$\underline{Thm}$
Let $A \in M_{m \times n},\, B,C \in M_{n \times p},\, D,E \in M_{q \times m}$.
Then
$(a)$ $A(B+C)=AB+AC,\, (D+E)A=DA+EA$
$(b)$ $a(AB)=(aA)B=A(aB)$ $(a \in \mathbb{F})$
$(c)$ $I_{m}A=A=AI_{n}$
$(d)$ If $V$ is an n-dimensional vector space with an ordered basis, then $[I_{V}]_{\beta}=I_{n}$.

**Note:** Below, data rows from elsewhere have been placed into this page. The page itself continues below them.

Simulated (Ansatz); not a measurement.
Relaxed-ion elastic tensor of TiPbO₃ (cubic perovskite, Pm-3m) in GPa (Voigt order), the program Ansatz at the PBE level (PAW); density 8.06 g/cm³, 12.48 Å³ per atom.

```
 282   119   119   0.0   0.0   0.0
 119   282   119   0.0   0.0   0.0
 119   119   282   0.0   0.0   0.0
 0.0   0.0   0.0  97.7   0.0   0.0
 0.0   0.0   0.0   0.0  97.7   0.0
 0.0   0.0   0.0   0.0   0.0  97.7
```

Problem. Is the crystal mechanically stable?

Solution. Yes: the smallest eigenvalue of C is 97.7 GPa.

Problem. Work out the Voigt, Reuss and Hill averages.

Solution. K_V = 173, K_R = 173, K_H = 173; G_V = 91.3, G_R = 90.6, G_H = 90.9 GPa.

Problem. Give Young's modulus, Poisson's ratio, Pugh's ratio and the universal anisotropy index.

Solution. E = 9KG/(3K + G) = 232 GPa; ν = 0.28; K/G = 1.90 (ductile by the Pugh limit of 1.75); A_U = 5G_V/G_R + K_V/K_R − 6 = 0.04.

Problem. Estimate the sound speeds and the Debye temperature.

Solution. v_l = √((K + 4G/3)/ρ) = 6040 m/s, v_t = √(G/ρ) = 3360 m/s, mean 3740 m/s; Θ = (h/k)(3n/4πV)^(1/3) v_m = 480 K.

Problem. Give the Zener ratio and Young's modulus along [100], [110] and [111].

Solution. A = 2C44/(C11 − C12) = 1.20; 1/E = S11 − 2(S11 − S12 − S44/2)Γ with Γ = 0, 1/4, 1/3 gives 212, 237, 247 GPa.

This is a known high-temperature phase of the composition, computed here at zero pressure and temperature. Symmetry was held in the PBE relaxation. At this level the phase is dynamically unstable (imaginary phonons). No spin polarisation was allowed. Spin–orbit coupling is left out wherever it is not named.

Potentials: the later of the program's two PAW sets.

$\underline{Proof \, of \, (c)}$
$$\displaystyle \begin{equation} \begin{split} (I_{m}A)_{ij} & = \sum_{k=1}^{m} (I_{m})_{ik} A_{kj} \\ & = \sum_{k=1}^{m} \delta_{ik} A_{kj} \\ & = A_{ij} \end{split} \end{equation}$$
$\underline{Coro}$
Let $A \in M_{m \times n},\, B_{1},\cdots,B_{k} \in M_{n \times p},\, C_{1},\cdots,C_{k} \in M_{q \times m},\, a_{1},\cdots,a_{k} \in \mathbb{F}.$
Then
$$\displaystyle \begin{equation} \begin{split} A(\sum_{i=1}^{k} a_{i}B_{i}) & = \sum_{i=1}^{k} a_{i} AB_{i} \\ & = (\sum_{i=1}^{k} a_{i}C_{i})A \\ & = \sum_{i=1}^{k} a_{i}C_{i}A \end{split} \end{equation}$$